Questions: Margin for Error and Knowledge Conditions
5 questions to test your understanding
Score: 0 / 5
Question 1 Multiple Choice
You are estimating crowd size and believe 'there are at least 200 people.' In a nearby possible world, there are only 199 people, and your perceptual process would generate the exact same belief. According to Williamson's margin for error principle, why do you not know there are at least 200?
AYour belief is statistically likely to be false, so it lacks the reliability required for knowledge
BYou would need more evidence — such as an exact count — before the belief could count as knowledge
CYour cognitive process cannot discriminate the actual 200-person case from a nearby 199-person case where your belief would be false, so there is no safety margin between your belief and error
DThe belief is too vague to qualify as propositional knowledge
The margin for error principle says knowledge requires that nearby worlds — worlds that could easily have been actual — are not error worlds. If a 199-person scenario would produce the same belief 'at least 200,' then your belief could easily have been false. The actual world is too close to an error world. The problem isn't reliability in general — you're reliable at rough estimation — but rather that the specific belief 'at least 200' sits right at the discriminatory boundary.
Question 2 Multiple Choice
Someone guesses that a coin will land heads, and it does. According to Williamson's safety-based account (related to margin for error), why doesn't the guesser know the coin will land heads?

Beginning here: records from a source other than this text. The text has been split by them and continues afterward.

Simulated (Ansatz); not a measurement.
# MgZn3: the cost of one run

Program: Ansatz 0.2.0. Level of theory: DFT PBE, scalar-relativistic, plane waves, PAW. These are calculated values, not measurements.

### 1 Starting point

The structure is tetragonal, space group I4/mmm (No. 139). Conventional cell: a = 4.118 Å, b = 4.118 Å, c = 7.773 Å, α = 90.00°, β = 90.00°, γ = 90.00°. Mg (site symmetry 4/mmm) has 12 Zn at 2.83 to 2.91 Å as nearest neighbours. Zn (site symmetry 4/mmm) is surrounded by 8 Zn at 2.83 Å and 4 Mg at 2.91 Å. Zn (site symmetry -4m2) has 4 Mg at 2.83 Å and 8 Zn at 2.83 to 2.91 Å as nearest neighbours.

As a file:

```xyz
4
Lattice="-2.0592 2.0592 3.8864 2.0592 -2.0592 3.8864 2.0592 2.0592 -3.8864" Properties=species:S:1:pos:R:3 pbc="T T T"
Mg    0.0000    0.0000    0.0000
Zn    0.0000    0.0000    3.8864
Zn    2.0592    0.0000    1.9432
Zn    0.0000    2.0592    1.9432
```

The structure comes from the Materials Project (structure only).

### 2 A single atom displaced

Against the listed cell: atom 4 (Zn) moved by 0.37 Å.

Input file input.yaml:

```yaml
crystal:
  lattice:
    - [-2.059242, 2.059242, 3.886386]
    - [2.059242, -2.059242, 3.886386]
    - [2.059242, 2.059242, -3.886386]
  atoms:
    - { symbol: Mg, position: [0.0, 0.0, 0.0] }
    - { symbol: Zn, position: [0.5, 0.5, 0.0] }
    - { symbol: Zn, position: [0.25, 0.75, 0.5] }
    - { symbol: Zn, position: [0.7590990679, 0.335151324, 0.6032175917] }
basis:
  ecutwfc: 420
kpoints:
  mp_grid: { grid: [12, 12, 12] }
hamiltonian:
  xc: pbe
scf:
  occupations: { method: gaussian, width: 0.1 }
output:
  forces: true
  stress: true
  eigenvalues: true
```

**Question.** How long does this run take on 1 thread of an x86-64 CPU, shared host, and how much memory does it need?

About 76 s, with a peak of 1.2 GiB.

AGuesses are definitionally excluded from knowledge by conventional usage, not by any substantive epistemic condition
BThere is a nearby possible world where the coin lands tails, and the guesser would have made the same 'belief' (guess) — so the belief could easily have been false; the margin separating the belief from error is zero
CThe guesser lacks adequate justification — they have no evidence about the coin — so the belief fails the justification condition
DThe guesser's belief is not reliably formed, but this is a separate issue from the margin for error principle
Safety requires that in nearby worlds, you don't believe falsely. For a guess, the nearest world where you 'believed' heads and would have been wrong (tails world) is equally close as the actual world. The belief is maximally unsafe — it could trivially have been false with no change in the guessing process. The margin for error framework explains this as a structural feature, not just a definitional exclusion.
Question 3 True / False
On Williamson's view, having a true justified belief is sufficient for knowledge if the justification was produced by a reliable cognitive process.
TTrue
FFalse
Answer: False
This is the claim of reliabilist accounts of knowledge, but Williamson's margin for error principle adds a further requirement: safety. Even a reliably formed true belief can fail to be knowledge if the actual world is too close to an error world — if the very same process could easily have produced a false belief in a marginally different situation. Borderline perceptual judgments are the key case: the process is reliable in general, but for borderline inputs it cannot discriminate, so safety fails.
Question 4 True / False
Williamson's margin for error principle implies that for genuinely borderline cases of vague predicates (like 'this is tall' when the person is borderline-tall), you cannot know which side of the boundary you are on.
TTrue
FFalse
Answer: True
This is one of Williamson's central applications. For any judgment about a borderline tall person, there is a nearby possible scenario where the person is (say) 1mm shorter and the predicate clearly does not apply — and your cognitive process would generate the same judgment. Since you cannot discriminate the actual case from nearby cases where your judgment would be wrong, the margin for error is zero, and knowledge is impossible. Vagueness generates structural ignorance, not mere practical uncertainty.
Question 5 Short Answer
Why does the margin for error principle explain why knowledge is not simply a matter of having a true belief formed through a reliable process?
Think about your answer, then reveal below.
Model answer: Reliability concerns how often a process produces true beliefs across its range of operation. But the margin for error principle concerns the specific actual situation: even a reliable process can, in a particular case, be operating right at its discriminatory boundary, where the actual world is indistinguishable from a nearby error world. In those cases, truth is present and the process is reliable in general, but the safety condition fails — the belief could easily have been false. Knowledge requires not just truth and reliability but structural distance from error in the actual case.
The distinction matters because it shows knowledge is not just a property of belief-forming methods in the abstract, but of the relationship between the believer's state and the world in the actual situation. Two people using the same reliable method can differ in whether they know, depending on how close their actual situation is to an error world.